Small groups of right-wing protesters - some of them carrying rifles - gathered outside heavily fortified statehouses around the country on Sunday, outnumbered by National Guard troops and police brought in to prevent a repeat of the violence that erupted at the US Capitol.
Crowds of only a dozen or two demonstrated at some boarded-up, cordoned-off statehouses, while the streets in many other capital cities remained empty. Some protesters said they were there to back President Donald Trump. Others said they had instead come to voice their support for gun rights or decry government overreach.

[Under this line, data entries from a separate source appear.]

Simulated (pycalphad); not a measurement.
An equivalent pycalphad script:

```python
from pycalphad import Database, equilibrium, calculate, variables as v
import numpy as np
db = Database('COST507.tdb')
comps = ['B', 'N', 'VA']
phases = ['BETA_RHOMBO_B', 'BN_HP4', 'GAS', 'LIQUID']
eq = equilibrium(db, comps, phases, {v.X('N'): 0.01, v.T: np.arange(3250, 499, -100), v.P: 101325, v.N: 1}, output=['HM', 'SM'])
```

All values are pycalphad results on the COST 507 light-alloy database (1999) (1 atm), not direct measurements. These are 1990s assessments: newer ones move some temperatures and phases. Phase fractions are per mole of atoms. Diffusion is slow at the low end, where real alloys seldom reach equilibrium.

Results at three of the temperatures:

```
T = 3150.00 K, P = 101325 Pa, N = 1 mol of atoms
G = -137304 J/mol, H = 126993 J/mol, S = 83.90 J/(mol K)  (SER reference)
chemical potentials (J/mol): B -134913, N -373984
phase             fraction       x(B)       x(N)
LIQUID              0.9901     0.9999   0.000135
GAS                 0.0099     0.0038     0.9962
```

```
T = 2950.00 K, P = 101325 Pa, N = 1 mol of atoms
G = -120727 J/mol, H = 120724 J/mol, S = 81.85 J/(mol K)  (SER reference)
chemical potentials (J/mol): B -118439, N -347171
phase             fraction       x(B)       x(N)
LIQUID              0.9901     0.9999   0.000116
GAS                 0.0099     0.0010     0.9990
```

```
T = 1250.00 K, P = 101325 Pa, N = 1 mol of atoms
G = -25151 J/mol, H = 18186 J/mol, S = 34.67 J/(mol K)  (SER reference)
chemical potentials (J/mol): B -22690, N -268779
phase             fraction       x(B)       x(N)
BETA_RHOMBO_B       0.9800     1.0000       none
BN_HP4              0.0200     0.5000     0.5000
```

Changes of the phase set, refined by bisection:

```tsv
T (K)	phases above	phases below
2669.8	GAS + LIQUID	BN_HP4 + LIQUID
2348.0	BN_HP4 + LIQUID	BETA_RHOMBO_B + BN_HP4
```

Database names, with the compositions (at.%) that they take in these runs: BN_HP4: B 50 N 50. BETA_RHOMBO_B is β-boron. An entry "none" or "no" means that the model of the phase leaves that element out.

"I don't trust the results of the election," said Michigan protester Martin Szelag, a 67-year-old semi-retired window salesman from Dearborn Heights. He wore a sign around his neck that read, in part, "We will support Joe Biden as our President if you can convince us he won legally. Show us the proof! Then the healing can begin."
As the day wore on with no bloodshed around the US, a sense of relief spread among officials, though they were not ready to let their guard down.
The heavy law enforcement presence may have kept turnout down. In the past few days, some extremists had warned others against falling into what they called a law enforcement trap.
Around 25,000 troops from the National Guard were deployed to Capitol buildings across the country, including those in Michigan, South Carolina and Ohio.
There was also a major police presence at the Washington Capitol, which was invaded by Trump supporters on 6 January as Congress certified the election results.
The tough security measures were aimed at preventing the violence and death that followed the breach of the Capitol in Washington, where five people were killed, including a police officer.
The FBI had warned of the potential for armed protests at the nation's Capitol and all 50 state capitol buildings over the weekend.
In some states, a small number of people turned up to mount counter protests. One man came early to greet any demonstrators at the Pennsylvania Capitol, saying he had heard about the possibility of a meet-up of a far-right militant group.
"I'm fundamentally against the potential protesters coming here to delegitimise the election, and I don't want to be passive in expressing my disapproval of them coming into this city," Stephen Rzonca said.
It came as the lead prosecutor for Mr Trump's historic second impeachment began building his case for conviction at trial, claiming that the president's incitement of the mob that stormed the Capitol was "the most dangerous crime" ever committed by a US leader.
"We're going to be able to tell the story of this attack on America and all of the events that led up to it," said Democrat Rep. Jamie Raskin. "This president set out to dismantle and overturn the election results from the 2020 presidential election. He was perfectly clear about that."
A Senate trial could begin as soon as this week, as Democrat leader Joe Biden is sworn in as the 46th president.
The House of Representatives voted to impeach Mr Trump last Wednesday, one week after the violent insurrection that interrupted the official count of electoral votes and ransacked the Capitol.
Before the mob overpowered police and entered the building, Mr Trump told them to "fight like hell" against the certification of Mr Biden's election win.